Doodle Your Keypoints: Sketch-Based Few-Shot Keypoint Detection¶
Conference: ICCV 2025 arXiv: 2507.07994 Code: https://subhajitmaity.me/DYKp Area: Keypoint Detection / Few-Shot Learning Keywords: keypoint detection, few-shot learning, sketch, cross-modal, domain adaptation
TL;DR¶
This paper proposes the first sketch-based cross-modal few-shot keypoint detection framework. By leveraging a prototype network, grid-based locator, prototype domain adaptation, and a de-stylization network, the framework detects novel keypoints on unseen categories in real photographs using only a handful of annotated sketches.
Background & Motivation¶
Keypoint detection is a fundamental problem in computer vision, with broad applications in pose estimation and landmark detection. Existing methods suffer from the following limitations: - Reliance on large-scale annotations: Heatmap regression and direct regression methods require large annotated datasets. - Restricted few-shot generalization: Existing few-shot keypoint methods are confined to specific image domains and cannot generalize to novel keypoints or unseen categories. - Inaccessible source data: In real-world scenarios, source-domain images may be unavailable due to privacy, ethical, or scarcity constraints.

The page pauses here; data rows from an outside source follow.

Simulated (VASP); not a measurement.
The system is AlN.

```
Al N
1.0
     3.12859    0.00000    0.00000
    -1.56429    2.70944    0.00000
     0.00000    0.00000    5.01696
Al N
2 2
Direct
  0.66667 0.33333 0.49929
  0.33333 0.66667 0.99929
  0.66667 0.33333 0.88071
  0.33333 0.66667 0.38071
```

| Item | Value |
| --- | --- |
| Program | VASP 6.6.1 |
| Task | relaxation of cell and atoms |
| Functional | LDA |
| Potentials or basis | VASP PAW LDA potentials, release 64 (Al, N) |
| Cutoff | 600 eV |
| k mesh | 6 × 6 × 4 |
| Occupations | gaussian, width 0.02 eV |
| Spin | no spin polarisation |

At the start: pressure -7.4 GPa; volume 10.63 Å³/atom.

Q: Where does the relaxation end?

Why sketches? As one of the most natural forms of human expression, sketches offer unique advantages: - Easy to obtain: a few strokes suffice to outline an object and annotate keypoints. - No source-domain real images required: enables source-free few-shot detection. - Practical relevance: for rare species, privacy-restricted, or heavily occluded scenarios, sketches may be the only feasible reference.
Core challenges include: (1) the large domain gap between sketches and photographs; (2) cross-modal embedding alignment at the keypoint level; and (3) style variation induced by differences in user drawing styles.
Method¶
Overall Architecture¶
The task is formulated as an N-way K-shot learning problem: given K annotated sketches (support set), detect N keypoints in M real photographs (query set). The framework consists of: 1. Image encoder F: extracts feature maps from support edge maps and query photographs. 2. Keypoint extractor P: extracts keypoint embeddings from feature maps via Gaussian pooling. 3. De-stylization network Z: maps support embeddings of varying styles to a style-agnostic representation. 4. Prototype construction: averages de-stylized support embeddings to form keypoint prototypes. 5. Feature modulator M: produces attention features via element-wise multiplication of prototypes and query features. 6. Descriptor network D + Grid-Based Locator (GBL): multi-scale grid classification combined with offset regression for keypoint localization.
Key Designs¶
Gaussian pooling for keypoint extraction: $\(\mathcal{P}(f_k, \mathbf{u}_{k,n}) = \sum_{\mathbf{x}} \exp\left(\frac{-\|\mathbf{x} - \mathbf{u}_{k,n}\|_2^2}{2\xi^2}\right) \cdot f_k[\mathbf{x}]\)$
This extracts discriminative local context without requiring hard boundaries.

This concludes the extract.